The head of the TSA told US House lawmakers that the diversion of agency personnel to the US-Mexico border “will have no effect on aviation security whatsoever,” adding, “We have baseline aviation security that we do not go below.”

In remarks made during a June 25 hearing of the House Oversight Committee held to discuss TSA security vulnerabilities, TSA administrator David Pekoske reported that the agency has deployed less than 100 transportation security officers (TSO) to the Southern border, all of whom are volunteers.

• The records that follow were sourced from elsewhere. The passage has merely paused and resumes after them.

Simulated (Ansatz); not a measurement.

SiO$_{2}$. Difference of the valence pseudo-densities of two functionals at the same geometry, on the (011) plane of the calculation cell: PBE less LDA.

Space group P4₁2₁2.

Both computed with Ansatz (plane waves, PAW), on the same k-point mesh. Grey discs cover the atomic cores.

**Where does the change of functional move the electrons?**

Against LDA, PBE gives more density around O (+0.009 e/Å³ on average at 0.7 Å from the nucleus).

“Whenever we decide that a volunteer is able to deploy, we take a very careful look at the airport from which these agents are deploying to make sure that we can mitigate the risks at that airport and also to manage throughput for all the passengers going through ... I have to balance the risk at the Southern border with the need to keep airports staffed,” Pekoske said.

Chairman Elijah Cummings (D-Maryland) said the agency has diverted nearly 200 employees total to the border from more than 50 airports and agency headquarters—a figure that also includes supervisors, inspectors and other personnel, in addition to 172 Federal Air Marshals. He said TSA told the Committee in a June 21 letter that an additional 294 employees have been approved to make the trip to the border in coming weeks.

“On one hand, TSA has dozens of security vulnerabilities that have languished for years, and the administration is asking Congress for 700 more TSA screeners to handle huge increases in air travel traffic,” Cummings said. “Yet on the other hand, the administration is taking more than 350 of these critical TSA employees, diverting them away from their primary responsibilities securing our nation’s airways, and sending them to the border. And many more may be sent.” 

The Trump Administration has been urging Congress to approve emergency supplemental funding to bolster the agencies that have been forced to divert resources to address the situation on the US-Mexico border. Without additional funding, the Department of Homeland Security (DHS), which houses TSA and Customs and Border Protection (CBP), has said it may be forced to make additional program cuts, adding to the strain on airport wait times. An emergency funding bill that would send $4.5 billion to address the humanitarian crisis at the US-Mexico border has been approved by the House Appropriations Committee and is set to be considered this week by the full chamber.

The Senate Appropriations Committee on June 25 also advanced a measure to send $4.59 billion to augment the agencies responding to the surge in migrant arrivals at the border. 

DHS deputy assistant inspector general (IG) Donald Bumgardner told the Committee the IG has conducted four covert tests of TSA operations since 2014 that have identified security vulnerabilities related to human error, unclear procedures and technological limitations that contribute to security weakness.

Bumgardner said that, although TSA has taken action to implement many of the IG’s security-related recommendations, 39 have not been implemented; of those, 17 recommendations have remained open since FY2017 or earlier. Those 17 recommendations relate to testing of screening equipment; Pre-Check vetting and screening operations; implementing a risk-based screening strategy; and developing a budget process that allocates resources according to risk.

Chairman Cummings also announced plans to introduce a new bill called the “Covert Testing and Risk Mitigation Improvement Act” with House Homeland Security Committee chairman Bennie Thompson (D-Mississippi) that would “establish standards for covert testing and require TSA to track and report its progress in vulnerabilities as part of its annual budget submission to Congress.”